[MLton-user] Combining type-indexed values using functors or how to
get two for the price of one
Vesa Karvonen
vesa.karvonen at cs.helsinki.fi
Tue Aug 29 15:00:00 PDT 2006
In
Encoding Types in ML-like Languages
Zhe Yang
ICFP 1998
http://mlton.org/References#Yang98
the problem of combining type-indexed values that use the (ad hoc)
value-dependent encoding is explained. ("Value-dependent" means that the
type-index depends on (and essentially is) the value that is being
indexed.) The problem is nicely demonstrated in the paper using the
example
fn T => flatten T o super_reverse T
where the type-indexed values flatten and super_reverse would ideally be
separately implemented functions that need not know anything about each
other. Unfortunately, that would seem to be in conflict with the value
dependent encoding of type-indices. It is also mentioned that the problem
can be evaded by tupling the type-indices. In this reasonably brief note
I'll follow up on that idea.
Let me first note that the problem is quite real. Combining *arbitrary*
type-indexed values using value-dependent encodings can not be done
conveniently (or so it seems to be). However, it seems that many useful
type-indexed values can be specified using the same kind (as in having the
same signature) of type-indices and if we restrict the problem to
combining type-indexed values that share the same kind of type-indices,
then we can combine them fairly conveniently. It should be possible for
the following signature for "structural" (meaning that no "nominal" data
is used to specify type-indices) type-indices to be shared by
implementations of such type-indexed values as (the example types are
somewhat naive, but should give the idea)
- arbitrary: 'a t -> rnd_gen -> 'a,
- compare: 'a t -> 'a * 'a -> order,
- dummy: 'a t -> 'a,
- embedding: 'a t -> ('a, Foreign.value) emb,
- hash: 'a t -> 'a -> word, and
- serialization: 'a t -> ('a, Word8Vector.vector) emb.

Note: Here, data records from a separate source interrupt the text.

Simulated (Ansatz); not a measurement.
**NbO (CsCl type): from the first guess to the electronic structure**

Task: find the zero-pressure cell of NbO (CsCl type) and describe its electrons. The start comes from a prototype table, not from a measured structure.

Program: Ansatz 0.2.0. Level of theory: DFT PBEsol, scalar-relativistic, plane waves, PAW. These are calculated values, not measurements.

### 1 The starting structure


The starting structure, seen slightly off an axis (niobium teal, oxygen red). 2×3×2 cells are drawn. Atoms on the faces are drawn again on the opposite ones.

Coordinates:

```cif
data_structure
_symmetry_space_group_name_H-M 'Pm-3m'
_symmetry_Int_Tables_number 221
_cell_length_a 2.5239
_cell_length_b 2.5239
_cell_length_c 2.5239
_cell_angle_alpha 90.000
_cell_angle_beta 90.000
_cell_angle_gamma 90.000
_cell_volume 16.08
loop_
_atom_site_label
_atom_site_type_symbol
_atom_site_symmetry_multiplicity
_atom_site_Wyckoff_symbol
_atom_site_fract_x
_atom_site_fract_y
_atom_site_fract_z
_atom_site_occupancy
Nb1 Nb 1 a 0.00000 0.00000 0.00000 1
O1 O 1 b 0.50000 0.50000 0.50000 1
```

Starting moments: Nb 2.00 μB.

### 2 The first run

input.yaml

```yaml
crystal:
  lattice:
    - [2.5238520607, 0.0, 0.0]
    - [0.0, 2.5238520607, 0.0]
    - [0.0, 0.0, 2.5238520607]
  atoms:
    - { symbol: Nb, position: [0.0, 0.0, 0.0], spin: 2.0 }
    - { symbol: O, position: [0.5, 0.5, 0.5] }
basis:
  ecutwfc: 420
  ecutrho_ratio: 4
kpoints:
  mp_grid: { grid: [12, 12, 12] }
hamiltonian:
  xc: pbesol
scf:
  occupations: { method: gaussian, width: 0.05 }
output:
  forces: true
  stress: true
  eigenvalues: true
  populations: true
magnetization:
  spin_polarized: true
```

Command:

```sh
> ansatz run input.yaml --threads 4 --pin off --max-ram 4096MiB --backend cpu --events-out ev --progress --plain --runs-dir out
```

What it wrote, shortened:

It would be unfortunate if we would have to implement the type-indices
for each user-defined type and each type-indexed value separately. On the
other hand, consider the possibility that the following code
fun option a = iso (fn NONE => INL () | SOME a => INR a,
fn INL () => NONE | INR a => SOME a)
(unit + a)
would be sufficient to implement a hash function, a compare function, a
dummy function, a function for generating arbitrary values, serialization
functions, and even embedding functions (for an embedded interpreter) (and
more) for the option datatype.
(Full code is included in this message. See the end of the message for
utilities.)
Let's then take a look at the STRUCTURAL_TYPE signature:
signature STRUCTURAL_TYPE =
sig
type 'a t
val iso : ('a, 'b) iso -> 'b t -> 'a t
val * : 'a t * 'b t -> ('a, 'b) product t
val + : 'a t * 'b t -> ('a, 'b) sum t
val Y : 'a t Fix.t
val --> : 'a t * 'b t -> ('a -> 'b) t
val exn : exn t
val regExn : (exn -> ('a * 'a t) option) effect
val array : 'a t -> 'a array t
val list : 'a t -> 'a list t
val refc : 'a t -> 'a ref t
val vector : 'a t -> 'a vector t
val bool : bool t
val char : char t
val int : int t
val real : real t
val string : string t
val unit : unit t
val word : word t
end
I won't go into the design of the above signature. It is a straighforward
simplification of the signature of show as described on the page
http://mlton.org/TypeIndexedValues
and shares essentially the same design patterns. It is also
straightforward to implement a functor for lifting modules that implement
the above signature to modules that implement a minor generalization of
the signature used by show, but I'll skip that.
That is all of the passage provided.